I do this on the regular. Let me explain my process.
Produce, seafood, meat etc usually always require some form of processing, so I need to “yield”
everything to cost it accurately. Meaning, I purchase 4540g (10lbs) of potatoes for $1lb, but I peel them and my waste is let’s say 454g (1lb) which is 10%. My yield is 4086g (9lbs), so it actually cost me $10 for 9lbs of usable potatoes which is ends up really costing me $1.11lb. Same steps apply for processing a whole tenderloin, sirloin, fish etc.
Now that I have my usable yield of potatoes I can use that in my recipe/menu item. I go through and do this for every item that I’m using in the dish/recipe (if it will have any waste whatsoever so I can cover my loss on the waste)
I plate my dish for myself to taste it and to weigh out each ingredient. 2g kosher salt, 20ml olive oil, 50g cleaned sirloin etc etc. lets say the total cost
Of my dish is $5.46. Generally speaking, restaurants aim to run no higher than 30% food cost on a dish. However that isn’t always the case as perception of value, expensive ingredients and other things can skew this. As long as the menu as a whole is coming in under 30% usually it’s fine.
At $5.46 my selling price would be:
5.46 divided by 30% = $18.20
Make sense OP?
Our very basic rule of thumb was 25% of the cost is ingredients, so $5 worth of food in the dish, $20 roughly would be the menu price.
Obviously this doesn’t fit all situations, and was more of an average target overall, but for most main dishes it gave us a good starting point. Starters and small plates and labour intensive dishes might be more like 15-20%. Specials of course was just trying to clear out whatever crap we had too much of, so that would be like 33%.

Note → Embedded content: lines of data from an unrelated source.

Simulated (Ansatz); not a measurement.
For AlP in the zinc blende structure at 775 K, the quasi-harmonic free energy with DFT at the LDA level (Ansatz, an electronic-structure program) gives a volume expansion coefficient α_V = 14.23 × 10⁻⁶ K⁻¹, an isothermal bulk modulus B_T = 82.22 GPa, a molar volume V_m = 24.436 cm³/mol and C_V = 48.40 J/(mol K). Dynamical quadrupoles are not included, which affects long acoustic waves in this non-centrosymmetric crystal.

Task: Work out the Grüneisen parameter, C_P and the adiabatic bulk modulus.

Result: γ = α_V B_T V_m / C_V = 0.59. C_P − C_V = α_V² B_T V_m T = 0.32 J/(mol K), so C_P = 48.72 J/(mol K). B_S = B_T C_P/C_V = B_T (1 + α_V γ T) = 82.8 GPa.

You don’t want to price yourself out of the market, and you also don’t want customers to undervalue your food by making it too cheap, so you’d have to take this with a dose of common sense.
You estimate the costs, you do some market research to see what sells and what prices people buy at, you see how profitable it would be at each price and decide if you want to go for quality of quantity, and thats it; Sometimes you “normalize” prices. makign some things cheaper, even at a a lost, because they are covered by others that have a lower cost. Ice cream shops do this a lot (it allows you to have more flavors)
Well-run F&B operations definitely have formulas that consider the fixed and variable costs that go into each plate. This isn’t just about chain restaurants, also (and especially) independently-owned places need to find a version.
If you come up with a dish that calls for four nice big scampi and it keeps leaving the kitchen with five you will quickly kill your margins. Obviously you can adjust some so that the overall experience makes sense for a diner, but pricing is a business decision, not a gut feeling.
A friend just to have a fast food (not chain) restaurant and he would do it by estimation: I buy 1lb of meat and I can make X dishes. Then knowing the price by dish, he’d add a margin. I imagine larger restaurants get it a bit more complicated, but I’d be surprised if no stocking/ordering software handle this (knowing price per pound, inputting how much of ingredient is in a plate, use that ratio to find cost). Even maybe some spreadsheets in excel would be enough
I can calculate the exact ingredient cost of every dish that is put out by the kitchen. We take that cost and bump up the price by x percentage to hopefully cover overhead but be competitive with everyone else in the area (if we have to. Say my place just got written up as a “best date night”, we can charge a bit more for date night items, but that takes more dedicated analysis than just calculating cost), and the difference is generally made up by the bar.